I see a bandwagon developing. A few years ago strategy was the buzzword in media and agencies quickly positioned themselves on the basis of their thinking, insight and understanding. I get the feeling that return on investment will follow a similar trend. I noticed yesterday Mindshare referred to in the Financial Times as a media investment house. I see why media agencies want to move up the food chain, but I think there are many potential hurdles on the way.

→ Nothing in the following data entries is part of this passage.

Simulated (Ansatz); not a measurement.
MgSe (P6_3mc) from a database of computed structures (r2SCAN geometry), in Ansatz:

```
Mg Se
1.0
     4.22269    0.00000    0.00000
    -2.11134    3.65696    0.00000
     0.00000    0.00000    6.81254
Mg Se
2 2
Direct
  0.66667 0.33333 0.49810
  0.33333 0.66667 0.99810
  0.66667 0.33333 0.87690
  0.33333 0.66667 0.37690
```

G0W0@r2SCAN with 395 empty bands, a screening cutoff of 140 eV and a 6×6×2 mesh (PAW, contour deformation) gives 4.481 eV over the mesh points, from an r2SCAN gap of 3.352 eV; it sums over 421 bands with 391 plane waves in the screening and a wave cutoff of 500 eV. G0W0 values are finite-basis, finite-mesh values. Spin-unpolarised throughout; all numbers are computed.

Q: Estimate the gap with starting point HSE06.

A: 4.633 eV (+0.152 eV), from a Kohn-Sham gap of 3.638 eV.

There is a fundamental difference between the emergence of strategic thinking and the ambition to determine return on investment. The development of media strategy was important to the advertising process in that it addressed a major vacuum in the contribution that media agencies were making to advertising. This was inevitable with the consequent explosion of media opportunities. In summary, it was about improving input. Measurement of return on investment of media expenditure is very different – it’s about output. I see ROI as the analysis of the relationship between a wide variety of variables and, consequently being, a complex and imprecise science. Sir John Banham, ex Director General of the Confederation of British Industry said in the introduction to Advertising Works 7 that “we are in danger of valuing most highly those things that we can easily measure and discounting those we can’t, meaning we are often precisely wrong rather than approximately right.”
Return on investment is a complex area for media agencies to get involved in and I would suggest caution before grabbing it merely as a piece of positioning. Isolating the effect of media investment from a communication strategy is not straightforward. Many other variables have far greater effect and most of these are out of the control of the media agency, ranging from the weather to the quality of creative work. Committing to improving return on investment of communication without being in control of all aspects of the process is probably not possible. Also analysis we have done in this area often suggests that short term tactics ranging from promotions to exploiting direct channels demonstrate a far more quantifiable short term return than longer term investment in advertising.
I suppose in summary I am suggesting that in the constant search by agencies to be different from each other and be more relevant to clients, there is a danger that we might create expectations that we cannot deliver against. I am not a Luddite. I think accountability is vital and I recently co-wrote the first paper from a media agency to win 3 IPA Effectiveness Awards. However, one piece of learning I got from the winning paper was that we were able to prove that for every pound we spent, we generated 19 because we had some control over every aspect of the process and the client, Domino’s Pizza. A more complex model would have made it far more difficult to isolate the effect. Return on investment is too important to be used as piece of competitive positioning if the media industry has ambitions to be taken seriously.